August 13, 1986|JERRY CROWE | Times Staff Writer

Gary Wellman, an All-Southern Section running back who signed with USC, probably cost himself a year of college athletic eligibility by dropping a science class during the spring semester this year at Westlake High.

Wellman failed to meet the NCAA's new academic standards for incoming freshmen, which require a minimum score on either of two national aptitude tests and a minimum grade-point average in a core curriculum of high school courses that includes three years of English, two years of math, two years in a social science and two years in a natural or physical science.

Wellman's score of almost 1,000 on the Scholastic Aptitude Test and his 2.8 grade-point average were well above the minimum requirements, but his core curriculum fell short when he dropped a science class last spring, Westlake football Coach George Contreras said.

Wellman completed only 1 1/2 years in natural or physical science courses, Contreras said.

"Gary is a half-unit short," said Frank Falks, a USC assistant football coach.

It was reported Tuesday that Alex DeHayward, a former Montclair Prep defensive lineman, also would be ineligible this season at USC, but Falks said DeHayward's status is still pending. "We don't know all of his grades yet," Falks said.

Of the 18 high school seniors signed by the Trojans last February, Falks said, Wellman is the only one who definitely will not be eligible this season.

Wellman's father, Jack, said his family would not comment until his son's eligibility status is released to the media by the USC sports information office. Jack Wellman, who would not allow a reporter to talk to his son, said he expected the information to be released next week.

He said his son, who played in the Shrine All-Star football game on Aug. 2, still plans to enroll at USC this fall.
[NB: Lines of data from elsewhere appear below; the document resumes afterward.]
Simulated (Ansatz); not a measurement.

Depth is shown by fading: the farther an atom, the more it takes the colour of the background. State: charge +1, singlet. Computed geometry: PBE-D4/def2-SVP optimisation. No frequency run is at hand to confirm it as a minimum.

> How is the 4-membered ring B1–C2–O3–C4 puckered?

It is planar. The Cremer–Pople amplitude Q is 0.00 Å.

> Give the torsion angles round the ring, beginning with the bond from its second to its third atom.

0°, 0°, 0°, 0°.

Under the NCAA's new rules, Wellman will not lose his scholarship, but will be ineligible to practice with the team for a year, including spring workouts, and will forfeit a year of eligibility.

He could retain four full years of eligibility--but still not be eligible for a year--if he paid his own way to USC in his freshman year.

Contreras said that Wellman was unaware of his academic deficiency until last month. He said Wellman asked about making up the course in summer school, but was told by USC that the rules would not allow that because he had already graduated from Westlake High.

Wellman dropped the class in the spring, Contreras said, because he needed to take a different class to meet Westlake's graduation requirements.

Contreras said that Wellman's counselor, Howard Brody, told Wellman that he could drop the science course because he had already met USC's admissions requirements in science.

Brody could not be reached for comment.

"All of us are a little bit at fault here," Contreras said. "I'm probably a little bit at fault for not explaining things better to Gary and his family. The counselor would have to be somewhat at fault for not knowing the exact NCAA rules, although I don't think that's his No. 1 priority in counseling kids.

"And I would say that USC is at fault a little bit, too, in that, when a kid signs up for football, they should check his transcript and make sure he's taking the right classes. There should be no question in the kid's mind as to what class he should drop, if he does have to drop a class."

Asked if he believed that Wellman was given bad advice, USC's Falks said: "Don't make me get personal. I think the problem is, the counselors are aware, but they don't understand all the NCAA rules. And I'm not sure how much the NCAA did to inform them of the new rules."

Because the new rules were passed only seven months ago, this year's freshmen are "guinea pigs," Falks said.

In the next year, Falks said, "a lot of people will become more aware of what's necessary. The next class won't run into the problems this class is running into."

But for Wellman, a sprinter who finished fifth in the 100-meter dash at the state meet in June, that will be too late.

"What's really a problem for him is, he's making the switch from running back to wide receiver and he can't practice for a full year," Contreras said.

"That's going to set him pretty far behind as far as learning a new position."

Wellman could play this season at a junior college, but Contreras believes that Wellman would not want to risk losing his scholarship to USC.

"If he was to go to Moorpark College, say, and blow out his knee in the first game," Contreras said, "he would have nothing."